Question 96 An analyst just received the following information for Mythical Interactions, Inc. A senior equity trader in her group wants to know if he should purchase a large block of the stock. Earnings retention rate at 65% Required rate of return, ke, of 11% Return on equity (ROE) of 13%, expected to remain constant Estimated Sales per share of $175 Estimated gross profit margin of 22% Estimated depreciation per share of $20 Estimated interest expense per share of $12 Corporate tax rate of 40% Current market price is $45.50 per share Based on the assumptions above, which of the following recommendations is most appropriate? The analyst should advise the trader to: A) purchase the stock. It is undervalued by approximately $8.00. B) not purchase the stock. It is overvalued by approximately $10.00. C) purchase the stock. It is undervalued by approximately $14.20. D) not purchase the stock. It is overvalued by approximately $14.20. Question 97 Which of the following is least likely an example of internal credit enhancement? A) Bond insurance. B) Cash reserve funds. C) Excess servicing spread accounts. D) Over-collateralization.
Question 98 If a portfolio manager anticipates a major increase in market interest rates, the most appropriate trading strategy is to purchase: A) short-maturity bonds with high coupon rates. B) long-maturity bonds with low coupon rates. C) high yield bonds with high coupon rates. D) bonds with high durations.

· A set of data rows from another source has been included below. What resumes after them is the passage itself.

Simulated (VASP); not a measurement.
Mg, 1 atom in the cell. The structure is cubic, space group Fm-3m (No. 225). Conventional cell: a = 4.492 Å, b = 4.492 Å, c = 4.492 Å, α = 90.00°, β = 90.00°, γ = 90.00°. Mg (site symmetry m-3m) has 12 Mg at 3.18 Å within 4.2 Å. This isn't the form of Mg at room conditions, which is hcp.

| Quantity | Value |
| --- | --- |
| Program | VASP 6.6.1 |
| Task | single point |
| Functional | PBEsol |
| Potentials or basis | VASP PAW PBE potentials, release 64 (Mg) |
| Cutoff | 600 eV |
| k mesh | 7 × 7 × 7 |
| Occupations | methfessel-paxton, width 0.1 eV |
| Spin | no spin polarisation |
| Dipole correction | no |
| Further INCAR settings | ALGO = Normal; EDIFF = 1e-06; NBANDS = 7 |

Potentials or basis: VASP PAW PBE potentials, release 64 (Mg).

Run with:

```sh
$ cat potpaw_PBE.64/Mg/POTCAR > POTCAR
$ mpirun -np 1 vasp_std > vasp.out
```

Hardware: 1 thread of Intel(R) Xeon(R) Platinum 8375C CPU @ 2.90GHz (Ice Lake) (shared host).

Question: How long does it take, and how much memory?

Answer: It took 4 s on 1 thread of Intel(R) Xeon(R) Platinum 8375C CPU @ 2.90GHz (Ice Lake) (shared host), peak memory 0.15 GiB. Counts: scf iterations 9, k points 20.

Question 99 A 12-year, $1,000 face value zero-coupon bond is priced to yield 7.0% on a semiannual basis. The price of the bond, and the amount of implicit interest will the bond pay over its life, are closest to: Price Interest A) $438 $562 B) $444 $556 C) $438 $556 D) $444 $562 Question 100 A 7% coupon bond with semiannual coupons has a convexity in years of 80. The bond is currently priced at a yield to maturity (YTM) of 8.5%. If the YTM decreases to 8%, the predicted effect due to convexity on the percentage change in price would be: A) +20 basis points. B) +40 basis points. C) +50 basis points. D) -50 basis points.